I cannot stress this enough, the kind of radical fundamentalism that IS promotes matters for its terrorist strategy. IS believes in a distinct variety of Islam that puts prominence on an end times scenario. The Islamic State’s strategy is to hit Western society with frequent and devastating attacks to provoke Western governments into a declaration of open war. The Islamic State actually wants to be attacked in a very specific Syrian location of its choice.

IS has attached pronounced significance to a Syrian city near Aleppo named Dabiq. IS members passionately rejoiced when they conquered Dabiq’s strategically inconsequential grasslands, and the organization named its propaganda magazine after the town. Dabiq is basically all farmland, but IS believes that Prophet Muhammad proclaimed that the armies of Rome would set up their camp there. The armies of Islam will then meet them in Dabiq, and the battle will lead to Rome’s demise as the world comes to an end.

Everything the Islamic State does is in anticipation of this event. IS awaits the arrival of an enemy army there, whose defeat will start the countdown to armageddon. The Islamic State holds the imminent fulfillment of prophecy as an article of faith, and that means it is ready to cheer its own near-obliteration while remaining confident that it will receive divine rescue if it stays true to its religious model.

The prophetic tale that predicts the encounter at Dabiq refers to the enemy as Rome. The identity of who this Rome is remains widely debated among IS membership, because the Pope no longer controls a vast military. Some members argue that Rome is the Republic of Turkey. Other IS members suggest that Rome is an infidel army, and, if that is the case, many in IS are sure that must mean the Americans… or perhaps the French.

IS has captured large portions of land in Iraq and Syria since the summer of 2014.

The Islamic State has introduced forced conscription in the territories it has conquered. They’ve been going to the heads of families as well as tribes and saying, you have to give us one son from every family. And those young men are then taken to training camps.

The Islamic State’s principal forebear, al Qaeda, constructed its identity around extraordinary terrorist attacks because it aimed to “provoke and bait” the United States into “bleeding wars” throughout the Islamic world. Its ultimate goal was to use terrorism as a mechanism of change— to undermine the status quo and weaken Middle Eastern countries—so that radicals could turn those countries into an Islamic militant paradise. The Islamic State, in contrast, isn’t interested in creating a paradise on earth. IS wants to destroy the world in order to achieve a paradise in heaven.

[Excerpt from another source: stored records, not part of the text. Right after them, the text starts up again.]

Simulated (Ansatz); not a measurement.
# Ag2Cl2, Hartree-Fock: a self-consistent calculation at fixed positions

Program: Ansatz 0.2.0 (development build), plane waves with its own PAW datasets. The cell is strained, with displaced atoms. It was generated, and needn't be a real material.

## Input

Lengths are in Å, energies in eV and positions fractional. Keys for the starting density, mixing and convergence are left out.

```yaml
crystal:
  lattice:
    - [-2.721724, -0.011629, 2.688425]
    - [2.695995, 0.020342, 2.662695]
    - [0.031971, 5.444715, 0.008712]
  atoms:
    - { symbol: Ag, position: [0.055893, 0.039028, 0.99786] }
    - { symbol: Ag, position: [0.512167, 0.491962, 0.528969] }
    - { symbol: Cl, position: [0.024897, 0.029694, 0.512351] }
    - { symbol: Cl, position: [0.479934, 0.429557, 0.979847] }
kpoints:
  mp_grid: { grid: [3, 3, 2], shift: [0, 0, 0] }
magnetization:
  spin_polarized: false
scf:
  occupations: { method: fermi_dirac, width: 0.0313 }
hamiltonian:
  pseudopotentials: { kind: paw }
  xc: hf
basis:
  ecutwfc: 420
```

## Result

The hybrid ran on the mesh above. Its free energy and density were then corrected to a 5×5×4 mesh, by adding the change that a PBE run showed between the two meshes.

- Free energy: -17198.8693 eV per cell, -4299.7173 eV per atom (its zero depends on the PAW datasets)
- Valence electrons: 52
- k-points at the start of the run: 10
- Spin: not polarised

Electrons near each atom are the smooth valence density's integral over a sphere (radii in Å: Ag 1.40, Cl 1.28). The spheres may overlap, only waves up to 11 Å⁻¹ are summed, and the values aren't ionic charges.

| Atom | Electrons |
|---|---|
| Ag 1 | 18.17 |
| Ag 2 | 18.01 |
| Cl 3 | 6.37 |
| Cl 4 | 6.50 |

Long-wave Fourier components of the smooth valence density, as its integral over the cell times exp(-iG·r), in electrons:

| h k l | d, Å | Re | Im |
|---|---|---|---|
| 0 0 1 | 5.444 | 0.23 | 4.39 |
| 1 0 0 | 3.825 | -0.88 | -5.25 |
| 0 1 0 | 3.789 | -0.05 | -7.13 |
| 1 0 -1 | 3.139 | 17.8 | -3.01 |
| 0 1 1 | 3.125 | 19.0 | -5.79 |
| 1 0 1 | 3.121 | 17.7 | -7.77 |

Al Qaeda’s brand of Islamist ideology encouraged reconsideration of earlier Islamic religious positions. For example, a chief goal of bin Laden was to defend and preserve Sunni norms and laws against Western secular encroachment. Defensive arguments within bin Laden’s Salafi movement, often referred to as jihad, were accompanied by an unusual degree of openness to departures from past Islamic analysis and understanding. These departures included a call for a more rigid conservatism while promoting a militant vision and culture unheard-of in classical Islam.

The Islamic State takes these ideological departures further. IS has styled itself a state so that it can take up what Islamic law refers to as “offensive jihad,” the forcible expansion into countries that are ruled by non-Muslims. Without a caliphate, jihadists could only interpret their actions as defending themselves, because offensive jihad is still seen as an inapplicable concept. But the waging of war to expand the caliphate is an essential duty of the caliph. As an essential duty, IS hopes that its caliphate could potentially draw in millions of Muslims more for IS’s end of the world scenario.

Apocalyptic Jihad

December 21, 2012

As many of you know, many assertions have been made about the year 2012 in the Gregorian calendar. One of the most well-known beliefs  is that today, December 21, 2012, is supposed to be the end of the world. This idea was originally popularized by New Age devotees in the 1960s who re-imagined what they thought was ancient Mayan spirituality. Of course this is not what the ancient Mayan actually believed. This apocalyptic furor draws more from American concepts of dispensational postmillennialism and their fantasies about ancient Greek mystery cults than it does authentic Mayan prophecy and religion. But, there is a long tradition in most of the world’s religions in having a belief in an imminent end to the world. Islam is no exception, and many modern terrorist organizations and Arab insurgent groups use these tropes of Muslim religiousity to further their own ends.

Atomic Explosion

The Muslim tradition of apocalypticism comes out of an age spanning from the seventh century through the ninth century where a strong belief among the Muslims of that era in an imminent end of the world helped fuel their military conquests and empire expansion. The appearance of comets in the sky during this time followed by plagues and war fueled their speculations. Much of the Qur’an is written in an apocalyptic tenor where celestial phenomena (such as comets) and war are given as possible signs for the world’s end (Qur’an 30:1-6; 53:1, 54:1). Other verses speak to the nearness of the last hour (Qur’an 42:17; 54:1).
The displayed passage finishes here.